Communicating inside a pod
Containers inside the same pod share the same pod IP address. Usually, it is up to application developers to bundle the container images together and to resolve any possible resource usage conflicts such as port listening. In this section, we will pe into the technical details of how the communication happens among the containers inside the pod and will also highlight the communications that take place beyond the network level.
Linux namespaces and the pause container
Linux namespaces are a feature of the Linux kernel to partition resources for isolation purposes. With namespaces assigned, a set of processes sees one set of resources, while another set of processes sees another set of resources. Namespaces are a major fundamental aspect of modern container technology. It is important for readers to understand this concept in order to know Kubernetes in depth. So, we set forth all the Linux namespaces with explanations. Since Linux kernel version 4.7, there are seven kinds of namespaces, listed as follows:
- cgroup: Isolate cgroup and root directory. cgroup namespaces virtualize the view of a process's cgroups. Each cgroup namespace has its own set of cgroup root directories.
- IPC: Isolate System V Interprocess Communication (IPC) objects or Portable Operating System Interface (POSIX) message queues.
- Network: Isolate network devices, protocol stacks, ports, IP routing tables, firewall rules, and more.
- Mount: Isolate mount points. Thus, the processes in each of the mount namespace instances will see distinct single-directory hierarchies.
- PID: Isolate process IDs (PIDs). Processes in different PID namespaces can have the same PID.
- User: Isolate user IDs and group IDs, the root directory, keys, and capabilities. A process can have a different user and group ID inside and outside a user namespace.
- Unix Time Sharing (UTS): Isolate the two system identifiers: the hostname and Network Information Service (NIS) domain name.
Though each of these namespaces is powerful and serves an isolation purpose on different resources, not all of them are adopted for containers inside the same pod. Containers inside the same pod share at least the same IPC namespace and network namespace; as a result, K8s needs to resolve potential conflicts in port usage. There will be a loopback interface created, as well as the virtual network interface, with an IP address assigned to the pod. A more detailed diagram will look like this:
In this diagram, there is one Pause container running inside the pod alongside containers A and B. If you Secure Shell (SSH) into a Kubernetes cluster node and run the docker ps command inside the node, you will see at least one container that was started with the pause command. The pause command suspends the current process until a signal is received. Basically, these containers do nothing but sleep. Despite the lack of activity, the Pause container plays a critical role in the pod. It serves as a placeholder to hold the network namespace for all other containers in the same pod. Meanwhile, the Pause container acquires an IP address for the virtual network interface that will be used by all other containers to communicate with each other and the outside world.

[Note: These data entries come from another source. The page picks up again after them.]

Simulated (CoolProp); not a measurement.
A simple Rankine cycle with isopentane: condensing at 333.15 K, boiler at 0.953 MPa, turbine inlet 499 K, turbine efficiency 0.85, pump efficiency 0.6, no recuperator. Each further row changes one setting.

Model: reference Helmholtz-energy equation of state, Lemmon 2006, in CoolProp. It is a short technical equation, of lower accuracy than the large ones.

Beyond network communication
We decide to go beyond network communication a little bit among the containers in the same pod. The reason for doing so is that the communication path could sometimes become part of the kill chain. Thus, it is very important to know the possible ways to communicate among entities. You will see more coverage of this in Chapter 3, Threat Modeling.
Inside a pod, all containers share the same IPC namespace so that containers can communicate via the IPC object or a POSIX message queue. Besides the IPC channel, containers inside the same pod can also communicate via a shared mounted volume. The mounted volume could be a temporary memory, host filesystem, or cloud storage. If the volume is mounted by containers in the Pod, then containers can read and write the same files in the volume. Last but not least, in beta, since the 1.12 Kubernetes release, the shareProcessNamespace feature finally graduates to stable in 1.17. To allow containers within a pod to share a common PID namespace, users can simply set the shareProcessNamespace option in the Podspec. The result of this is that Application A in Container A is now able to see Application B in Container B. Since they're both in the same PID namespace, they can communicate using signals such as SIGTERM, SIGKILL, and so on. This communication can be seen in the following diagram:
As the previous diagram shows, containers inside the same pod can communicate to each other via a network, an IPC channel, a shared volume, and through signals.